These are significant developments for power utilities. For example, distribution automation in the feeder domain of distribution grids with the automation of monitoring, protection, and restoration to improve reliability, safety and efficiency at the distribution level.
Similarly, synchrophasor data opens the way to optimizing line capacities and efficiencies and facilitating integration with distributed energy resources.
As an example of such a use case, Dominique Verhulst, Global Energy Practice Leader at Nokia, cites a fire mitigation initiative by a US utility that draws synchrophasor data from several points on the distribution network, which is aggregated and analyzed to recognize breaking conductors and from where a goose message can be sent to the appropriate line switches to de-energize the line “before it hits the ground”, mitigating the risk of fires.
Such new use cases rely on the latest high bandwidth, low latency networks, which also offer the opportunity to implement a true multi-vendor environment.
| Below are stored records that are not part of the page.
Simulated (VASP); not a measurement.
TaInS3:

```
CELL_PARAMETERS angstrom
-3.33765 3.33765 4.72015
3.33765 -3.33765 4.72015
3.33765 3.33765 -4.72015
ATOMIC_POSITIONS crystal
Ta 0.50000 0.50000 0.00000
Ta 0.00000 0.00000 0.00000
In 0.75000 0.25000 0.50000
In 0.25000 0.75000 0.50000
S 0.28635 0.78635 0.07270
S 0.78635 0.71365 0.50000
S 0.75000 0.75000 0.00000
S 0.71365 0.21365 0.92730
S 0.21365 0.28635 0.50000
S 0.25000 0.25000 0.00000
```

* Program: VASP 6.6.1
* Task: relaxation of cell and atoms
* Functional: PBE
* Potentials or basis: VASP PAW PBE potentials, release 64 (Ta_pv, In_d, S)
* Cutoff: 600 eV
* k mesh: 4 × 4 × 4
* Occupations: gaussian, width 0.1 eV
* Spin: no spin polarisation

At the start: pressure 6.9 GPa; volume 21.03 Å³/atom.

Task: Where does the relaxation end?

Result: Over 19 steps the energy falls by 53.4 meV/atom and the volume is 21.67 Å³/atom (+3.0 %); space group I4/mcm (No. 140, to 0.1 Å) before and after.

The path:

“With the standardizations in these protocols it opens up the opportunity for utilities to step closer to multivendor interoperability for protection and control systems,” he says.
What are the steps to implementing IEC 61850?
Turning to the practicalities and technicalities of an IEC 61850 implementation, Hansen Chan, Product Marketing Manager for Digital Industries at Nokia, advises that the starting point for a utility is to evaluate the status of its communications infrastructure.
Some issues to consider include the right connectivity to support applications – such as distribution automation – that are both bandwidth intensive and latency sensitive, whether in the substation domain or in the wide area network and down to the last mile to smart meters in the feeder domains.
“With software playing a more and more dominant role in grid operation, communication reliability is key as without connectivity there is no visibility. Then the grid control system just would not function.”
Chan mentions that another key consideration is the “human layer” at the organizational level.
“Implementing IEC 61850 is a multi-disciplinary effort, so you need everyone to be on the same page and to work together towards a single vision. There are different teams that need to be involved not just on the communications side but for example in IT, as new software such as ADMS being delivered in a virtualized compute environment, the data centre network has become a critical part of the communication infrastructure foundation for IEC 61850.”
Verhulst adds that this multi-disciplinary requirement mirrors the trend in utilities of new talent hires who are familiar with these technologies at both hardware and software levels.
This will support the ongoing development of IEC 61850 with their ability to develop new solutions around it.
“Our expectation is that IEC 61850 will keep evolving towards more centralized protection and control and centralized remedial actions schemes that are relying on the more recent variants of the protocols such as the routed goose and sampled values that are becoming popular with utilities.”
What are the components of the IEC 61850 communication infrastructure?
IEC 61850 communications start from the station and process buses in substations and extend to the grid edge via the field area network (FAN) as well as to the network control centre and data center via the wide area network.
Thus, a reliable and functioning communication infrastructure is key.
Chan highlights the “service-centric approach” of Nokia, saying that it is an essential requirement of such a network foundation to support many different grid applications.
“There will be more and more applications coming for which one will need more and more network virtual segmentation and so one needs to have a communication network platform that allows them to be rolled out as required,” he says.
Chan also emphasizes the importance of incorporating broadband wireless access technology such as LTE into the service-centric network in order to deploy IEC 61850-based assets at the grid edge where fiber is not available.
Verhulst states that Nokia’s solutions are very comprehensive with radio access networks that allow individual private wireless infrastructures based on LTE or 5G to be built and are based on a “strong utility focus”, considering elements such as the backhaul requirements and the substation communication elements.
“Our implementation is an end-to-end IP/MPLS solution including a full series of substation and wireless fieldrouters, packet microwave and DWDM optical transport as well as the backbone networking infrastructure.”
He adds that cybersecurity concerns also have been considered and that secure encryption and key cycling are provided to safeguard grid communications.
What are the benefits of an IEC 61850 implementation?
Some of the stated benefits of an IEC 61850 implementation include the ability to roll out applications in a unified manner, interoperability with legacy devices and future-proofing for new technology integrations.
Verhulst says that utilities with which Nokia has worked on network implementations have seen improvements in SAIDI averaging between 30% to 50%.
Further, a JRC study on UK utilities found that they could save around £13 billion (€15.2 billion/$16.5 billion) in grid infrastructure investment with their implementation.
He also returns to the interoperability benefits, saying that Nokia sees IEC 61850 as clearly indicating the trend of utilities being able to “pick and choose” from among the vendors.
“It’s not going to be about whose hardware or software we should buy but more about who has the best to do what we need.
“And added value is going to come with the innovation from the vendors so it’s an interesting move that we will see more of ahead in the next five to ten years.”